**Diophantine Equation:**

In mathematics, a **Diophantine equation** is an equation, typically a polynomial equation in two or more unknowns with integer coefficients, for which only integer solutions are of interest. A **linear Diophantine equation** equates to a constant the sum of two or more monomials, each of degree one. An **exponential Diophantine equation** is one in which unknowns can appear in exponents.

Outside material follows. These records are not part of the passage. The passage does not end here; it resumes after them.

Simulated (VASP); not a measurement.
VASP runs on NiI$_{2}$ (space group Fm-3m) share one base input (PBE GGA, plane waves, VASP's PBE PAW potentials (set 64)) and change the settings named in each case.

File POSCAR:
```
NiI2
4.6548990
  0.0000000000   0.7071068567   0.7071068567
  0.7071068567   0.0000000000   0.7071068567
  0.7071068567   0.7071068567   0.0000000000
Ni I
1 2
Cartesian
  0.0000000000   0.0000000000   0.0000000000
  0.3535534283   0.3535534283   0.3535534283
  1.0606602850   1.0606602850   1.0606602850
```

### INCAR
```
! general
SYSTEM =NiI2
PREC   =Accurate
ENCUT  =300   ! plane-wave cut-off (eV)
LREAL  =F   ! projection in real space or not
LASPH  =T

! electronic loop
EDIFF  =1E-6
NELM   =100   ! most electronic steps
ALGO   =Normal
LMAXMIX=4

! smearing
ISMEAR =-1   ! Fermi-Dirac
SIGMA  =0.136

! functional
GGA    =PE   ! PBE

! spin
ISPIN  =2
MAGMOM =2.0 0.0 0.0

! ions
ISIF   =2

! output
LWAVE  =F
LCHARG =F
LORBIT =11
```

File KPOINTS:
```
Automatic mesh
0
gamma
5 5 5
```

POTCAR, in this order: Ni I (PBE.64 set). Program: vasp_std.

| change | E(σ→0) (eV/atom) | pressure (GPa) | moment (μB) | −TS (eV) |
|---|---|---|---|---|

**Diophantine problems** have fewer equations than unknowns and involve finding integers that solve simultaneously all equations. As such **sytems of equations** define **algebraic curves**, **algebraic surfaces**, or, more generally, **algebraic sets**, their study is a part of algebraic geometry that is called ** Diophantine Geometry**.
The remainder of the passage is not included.